Perhaps one can further break the joins into smaller ones, or in different ways (as was stated above along logical grouping of tables) but that wouldn’t be necessary. The example is used only to the extent to illustrate the point. In fact, this whole discussion is not tied or limited to SQL coding either. It is about the general ideas that are applicable to any programming: complexity of the code, principles for dealing with complexity and most important of all, the thought process underlying all this. It shows how in general a reasoned approach to programming improves it.

Refactoring

In the above example, the method applied to simplify and improve the code is called Refactoring and it’s a very important concept in programming and software design. According to Martin Fowler, the originator of the concept,

Refactoring is a disciplined technique for restructuring an existing body of code, altering its internal structure without changing its external behavior.

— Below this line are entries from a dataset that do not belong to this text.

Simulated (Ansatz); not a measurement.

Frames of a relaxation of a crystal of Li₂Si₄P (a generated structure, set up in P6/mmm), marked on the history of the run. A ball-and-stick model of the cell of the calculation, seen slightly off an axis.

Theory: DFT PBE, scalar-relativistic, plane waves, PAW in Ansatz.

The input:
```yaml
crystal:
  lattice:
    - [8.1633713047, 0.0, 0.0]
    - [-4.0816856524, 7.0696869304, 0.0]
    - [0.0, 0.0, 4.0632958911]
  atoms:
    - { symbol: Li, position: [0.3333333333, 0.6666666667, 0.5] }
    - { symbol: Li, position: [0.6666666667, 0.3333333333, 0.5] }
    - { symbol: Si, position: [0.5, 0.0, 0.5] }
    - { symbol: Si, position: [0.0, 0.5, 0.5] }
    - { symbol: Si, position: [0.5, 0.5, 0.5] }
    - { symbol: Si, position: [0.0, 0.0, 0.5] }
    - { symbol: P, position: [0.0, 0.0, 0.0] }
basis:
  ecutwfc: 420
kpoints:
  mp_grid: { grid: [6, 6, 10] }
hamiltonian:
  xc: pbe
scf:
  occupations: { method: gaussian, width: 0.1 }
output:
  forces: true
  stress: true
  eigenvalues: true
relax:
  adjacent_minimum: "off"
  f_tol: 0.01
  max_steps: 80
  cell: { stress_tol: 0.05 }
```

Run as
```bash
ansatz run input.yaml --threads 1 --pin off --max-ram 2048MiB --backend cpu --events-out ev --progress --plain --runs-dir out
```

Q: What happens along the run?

Its heart is a series of small behavior-preserving transformations. Each transformation (called a “refactoring”) does little, but a sequence of these transformations can produce a significant restructuring. Since each refactoring is small, it’s less likely to go wrong. The system is kept fully working after each refactoring, reducing the chances that a system can get seriously broken during the restructuring.

According to another definition,

In computer programming and software design, code refactoring is the process of restructuring existing computer code—changing the factoring—without changing its external behavior. Refactoring is intended to improve the design, structure, and/or implementation of the software (its non-functional attributes), while preserving its functionality. Potential advantages of refactoring may include improved code readability and reduced complexity; these can improve the source code’s maintainability and create a simpler, cleaner, or more expressive internal architecture or object model to improve extensibility.

There is one important point though that is not included in these definitions but In my view should have been:

with Refactoring, it is important to consider two aspects of it, or two meanings of it: the literal meaning and the logical meaning. In the literal sense, it is applied to existing, already-written code to improve it. But, in the logical sense it does not have to be that way. That is, the code should not be written badly first and then improved through refactoring, rather it has to be written with the refactoring already in mind, such that it should require the least amount of refactoring (properly designed) and ideally no refractory at all (in principle).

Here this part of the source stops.